| rev:text
| - Chipotle is one of my ultimate guilty pleasures. Each burrito, weighs in at approximately 900 calories. I feel like I have to run a marathon just to burn that thing off.
I've been to both the UNLV and Lake Mead locations and at both places, the employees assemble the burritos at super-sonic speeds, with the precision of surgeons. They know just the right proportions to give. I mean, they have assembly down to a science.
At the UNLV location, I've seen the line go out the door, but don't be discouraged, they move that thing along like the Matterhorn line at Disneyland.

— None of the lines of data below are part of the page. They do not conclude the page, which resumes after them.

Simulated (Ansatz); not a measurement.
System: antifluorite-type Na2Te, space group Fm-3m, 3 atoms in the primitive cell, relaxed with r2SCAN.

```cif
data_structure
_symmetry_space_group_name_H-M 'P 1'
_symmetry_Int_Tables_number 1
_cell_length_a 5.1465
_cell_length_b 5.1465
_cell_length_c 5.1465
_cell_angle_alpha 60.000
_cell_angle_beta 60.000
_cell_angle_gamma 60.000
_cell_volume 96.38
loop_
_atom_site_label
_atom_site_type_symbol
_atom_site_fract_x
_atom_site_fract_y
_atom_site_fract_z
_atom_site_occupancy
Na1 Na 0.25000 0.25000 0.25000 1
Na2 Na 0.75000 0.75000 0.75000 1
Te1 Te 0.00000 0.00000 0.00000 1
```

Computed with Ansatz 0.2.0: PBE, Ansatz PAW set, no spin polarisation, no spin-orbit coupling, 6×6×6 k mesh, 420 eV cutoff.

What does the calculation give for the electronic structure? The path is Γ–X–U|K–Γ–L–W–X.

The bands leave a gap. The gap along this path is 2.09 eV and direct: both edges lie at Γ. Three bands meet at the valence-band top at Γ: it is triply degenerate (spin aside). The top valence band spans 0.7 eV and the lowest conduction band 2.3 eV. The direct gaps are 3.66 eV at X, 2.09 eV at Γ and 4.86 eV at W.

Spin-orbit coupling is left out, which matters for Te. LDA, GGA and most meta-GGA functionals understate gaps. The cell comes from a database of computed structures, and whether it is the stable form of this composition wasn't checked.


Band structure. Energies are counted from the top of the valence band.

Okay, am I the only one that notices this? When you mix tomatoes and sour cream, it makes this awesome dressing. And the sour cream at Chipotle is really runny, so it mixes instantly. I feel like when I eat their burritos, there's a party in my mouth.
And I rarely eat meat because of ethical reasons, but their vegetarian burritos are tha shit. I don't even feel like I'm missing out.
Bonus. Their pork is free-range and all that good stuff, which actually takes care of those ethics issues. So sometimes I indulge in a fatty pig burrito (carnitas).
My boyfriend swears by the Barbacoa fajitas burrito. He can inhale Chipotle burritos in one sitting, but it normally takes me two.
Susan R is right, though. Its Subway meets Americanized Mexican food. I mean, come on ... they're owned by McDonald's.